Cold Mountain | Eastern North Carolina Now

    Publisher's note: (updated June 20, 2020) With all the "Woke" whining by Democratic Socialist children, and their petulent chronological adult cohorts, I am drawn today to a real story about a hard time that conditioned our people by a pivotal point in our past to be a better, stronger people. Seeing "Cold Mountain" for about the fourth time was as wonderful an experience as I remembered it to be the last time I sat for this film, and the music is most outstanding, which will always be a hook for me.

    
As Salmon Struggle to Return to the Place of their Origin ... so Must Inman

    Whenever I am drawn into a discussion about whether the film, "Cold Mountain," is better than the novel by Charles Frazier, the film always loses. That's understandable, considering that Frazier's Cold Mountain is one of the very best examples of great American Literature from the 20th Century, and let's be clear about this one thing: the United States was no slouch in this time period. The prose in this fabulous novel is some of the best ever written as it measures the absolute devotion, that drives one man to the brink of his own demise, as he struggles to rejoin his one true love.

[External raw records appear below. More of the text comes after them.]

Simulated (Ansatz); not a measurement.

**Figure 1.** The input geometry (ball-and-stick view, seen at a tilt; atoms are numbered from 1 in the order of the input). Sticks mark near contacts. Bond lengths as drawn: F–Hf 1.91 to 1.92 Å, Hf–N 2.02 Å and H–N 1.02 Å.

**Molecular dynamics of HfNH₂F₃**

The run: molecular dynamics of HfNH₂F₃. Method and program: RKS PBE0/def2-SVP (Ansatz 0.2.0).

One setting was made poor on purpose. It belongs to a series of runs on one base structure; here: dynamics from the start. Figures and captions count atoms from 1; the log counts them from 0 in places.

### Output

    It is a tale of devoted passion, and to what extent the animal instinctual urge to procreate will drive a man to consummate that insatiable need. W.P. Inman, perfectly portrayed by Jude Law, knew he would love Ada Monroe, passionately played by Nicole Kidman, from the first time he knew of her existence in the Cold Mountain community. Ada slowly realizes that she is drawn to the quiet, purposeful Inman, and all seems right in their budding relationship until the War Between the States intervenes.

    "Three cheers for North Carolina! Three cheers for the South," could be heard all about the grounds of the community's chapel as their service was interrupted by the announcement of North Carolina's secession from the Union. The ecstatic pronouncements of "We have our war!", and "It will be over in a few months.", would be replaced by the agony of death upon the battlefields and the desperation of want for the many and the neglect of the farms for everyone else. It was the South's darkest hour after over three years of war, and very few of the incredibly ecstatic young men who left the fictional town of Cold Mountain for the adventure of war would not be coming home.

Inman meeting Ada for the second time. She is taken by his humility: Above. The Reverend Monroe and devoted daughter, Ada: Bel
ow.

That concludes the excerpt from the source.